The disclosed racks may be only one-piece in assembled condition and can come from the manufacturer fully assembled. Alternatively, the racks can come in assembled or unassembled parts. In one example, the racks can be folded up when not in use to take up less space and to keep the lower portion of the rack out of reach of small children. The disclosed racks can be constructed having two or more pieces suspended together, or can be one piece without folding capability. Also, the adjustable assembly bracket may be formed as one piece where pivoting the catch section will also pivot the whole bracket to lock or unlock.

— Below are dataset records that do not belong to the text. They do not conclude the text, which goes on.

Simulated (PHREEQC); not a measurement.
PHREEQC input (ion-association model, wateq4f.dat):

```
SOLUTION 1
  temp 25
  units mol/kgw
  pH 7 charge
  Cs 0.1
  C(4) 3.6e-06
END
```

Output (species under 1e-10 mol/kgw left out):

The racks can also adjust to accommodate various sized and shaped wheel barrows without being removed or uninstalled. The disclosed racks and methods prevent the need for lifting the entire weight of the wheelbarrow for storage. Instead, the wheel barrow need only be rolled to position and tilted into place in the rack. This makes installation safer and easier for the user. However, the racks can be installed at higher positions that may require lifting a wheel barrow upward in order to store it on the rack.

Although certain wheel barrow storage racks and methods have been described herein in accordance with the teachings of the present disclosure, the scope of coverage of this patent is not limited thereto. On the contrary, this patent covers all embodiments of the teachings of the disclosure that fairly fall within the scope of permissible equivalents.

Claims

1. A wheel barrow storage rack comprising:

an elongate vertically oriented body having a top end and a bottom end, the top end mounted to a wall;

a wheel barrow support carried at the bottom end of the body;

an adjustable bracket assembly vertically positionally adjustable along the body; and

a wheel barrow catch pivotally carried as part of the adjustable bracket assembly.

2. A wheel barrow storage rack according to claim 1, wherein the body includes an upper body section and a lower body section pivotally coupled to one another and foldable relative to one another.

3. A wheel barrow storage rack according to claim 1, wherein the body includes an upper body section and a lower body section pivotally coupled to one another and separable from one another when folded relative to one another.

4. A wheel barrow storage rack according to claim 1, further comprising a rack mounting structure at the top end of the body.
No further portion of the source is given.